The Power of Multi-Language Applications
wbav queries: "I've been programming for a number of years, and someone always asks, 'What language do you use, Java or C++?'. Now personally, I find that question a little biased, mainly because, of how I program. Rather than making one massive program, adding in all the support I need to make up for weaknesses in languages, I prefer to make several different apps that call each other, each using the strengths of that particular language. I tend to use C++ as my controlling program, and then execute Perl, PHP, or Java depending on what will give me the best performance for and cause me the least amount of pain to accomplish the task at hand. Do you guys use this kind of method, or do you try to do everything in one program? What advantages or disadvantages do you see in creating one program compared to many programs?"
Absolutely. You should always use the best tool for the job.
Case in point, at where I work now, I inherited a Perl script which handles software sales on our website. It's an ugly bastard of a thing -- 1300 lines, like 60K long, no naming scheme on the variables, etc.

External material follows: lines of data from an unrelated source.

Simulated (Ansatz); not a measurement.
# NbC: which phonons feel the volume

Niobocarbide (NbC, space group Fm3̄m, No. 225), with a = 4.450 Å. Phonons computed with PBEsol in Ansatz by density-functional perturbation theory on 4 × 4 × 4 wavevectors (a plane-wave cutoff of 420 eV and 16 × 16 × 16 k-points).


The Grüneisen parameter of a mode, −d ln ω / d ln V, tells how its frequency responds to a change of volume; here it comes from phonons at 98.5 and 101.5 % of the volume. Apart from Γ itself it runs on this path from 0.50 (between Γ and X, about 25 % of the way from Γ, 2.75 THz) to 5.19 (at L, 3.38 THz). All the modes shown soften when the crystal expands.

So, rather than try to figure out all this code, I instead wrote a nice little Perl module that I use to call PHP code. Even went so far as to design a little communications protocol so that the PHP code can pass back values and the Perl can parse them and pass those variables to other PHP scripts.
Is it a bit resource intensive? Yep. But the tradeoff is that I did this in a fraction of the time that it would have taken me to hack on the existing Perl code, and since there's a big crunch to get this done on time, the boss is happy and I look good.